Emma Cocker is a writer-artist whose research focuses on artistic processes and practices, and the performing of thinking-in-action therein. Cocker’s language-based artistic research comprises a matrix of writing, reading and conversation practices, including diverse process-oriented, dialogic-collaborative and aesthetic-poetic approaches to working with and through language. She was a key-researcher within the project Choreo-graphic Figures: Deviations from the Line (2014 – 2017) for exploring the thinking-feeling-knowing between choreography, drawing and writing. Cocker’s writing has been published in Failure, 2010; Stillness in a Mobile World, 2010; Drawing a Hypothesis: Figures of Thought, 2011; Hyperdrawing: Beyond the Lines of Contemporary Art, 2012; On Not Knowing: How Artists Think, 2013; The Creative Critic: Writing as/about Practice, 2018; Live Coding: A User's Manual, 2023, and in the solo collections, The Yes of the No, 2016, and How Do You Do?, 2024. Cocker is co-founder of the international Society for Artistic Research Special Interest Group for Language-based Artistic Research. She is Associate Professor in Fine Art, Nottingham Trent University.

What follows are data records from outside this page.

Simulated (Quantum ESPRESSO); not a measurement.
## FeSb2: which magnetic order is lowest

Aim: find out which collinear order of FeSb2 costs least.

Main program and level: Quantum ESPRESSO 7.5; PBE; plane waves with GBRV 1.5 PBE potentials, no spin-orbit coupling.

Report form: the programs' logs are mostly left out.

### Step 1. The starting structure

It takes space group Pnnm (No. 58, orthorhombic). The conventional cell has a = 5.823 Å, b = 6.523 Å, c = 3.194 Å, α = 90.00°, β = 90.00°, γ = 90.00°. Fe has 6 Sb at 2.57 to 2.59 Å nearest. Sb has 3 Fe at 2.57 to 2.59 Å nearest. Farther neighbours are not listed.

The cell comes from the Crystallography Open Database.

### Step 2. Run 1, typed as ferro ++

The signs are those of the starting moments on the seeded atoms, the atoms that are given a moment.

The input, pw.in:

Colloquium Key-note: Uncertain Knowledge(s)

Uncertain Knowledge(s)

7th July 2021


I was invited as the key-note speaker for the colloquium Uncertain knowledge(s) organised by the Material Encounters research group at Birmingham City University| 7th July 2021

 

My abstract: Tactics for Preparing for the Unexpected 

By attending closely to the unfolding of artistic process, how might we go beyond the rhetoric of ‘not knowing’ towards a more nuanced understanding of the uncertain knowledge(s) generated in and through artistic research? How is an encounter with the unknown or unforeseen activated within the doing of artistic research, conceived as a co-constitutive, co-emergent process of collaboration between human and non-human forces and agencies? Rather than seeking to control or steer the research process towards a specific telos or outcome, how might the artist-researcher cultivate an attitude of openness, receptivity towards the unplanned for, that which cannot be anticipated in advance? How does the artist-researcher prepare for the unexpected? 

 

A version of my presentation can be encountered here

 

About the colloquium:

“The concept of material thinking offers us a way of considering the relations that take place within the very process or tissue of making. In this conception, the materials are not just passive objects to be used instrumentally by the artist, but rather, the materials and processes of production have their own intelligence that come into play in interaction with the artist's creative intelligence”, Bolt, B (2010), The Magic is in the Handling. In: E, Barrett, & B. Bolt, eds. Practice As Research: Approaches to Creative Arts Enquiry. London: I. B. Tauris & Company, pp.29-30.

 

An artist’s working process is a hidden yet significant journey: it is where ambiguous and uncertain knowledge(s) are given the opportunity to be discovered through materiality and encounter. The artist’s process itself is also a highly valuable practice of research, actively enabling new yet potentially slippery knowledge(s) to emerge through reflection, the synthesis of ideas and the unknown. This one-day colloquium seeks to provoke dialogues across practices to examine the possibilities and unknowns of process and matter as a critical meeting point between thought, intention, and the expectance of what might transpire. What happens when the outcome is not the goal? How can we conceptualise and capture the flux of artistic practice as research? Can the artmaking process that is unformulated, communicate research beyond words? Contributions from artists, researchers and all those in/between were invited that explore themes that include but are not limited to: Disruption; Im)materiality; Uncertainty and ambiguity; Material epistemologies; Risk, failure and the accidental; Process and the (un)finished work; The act of making and production.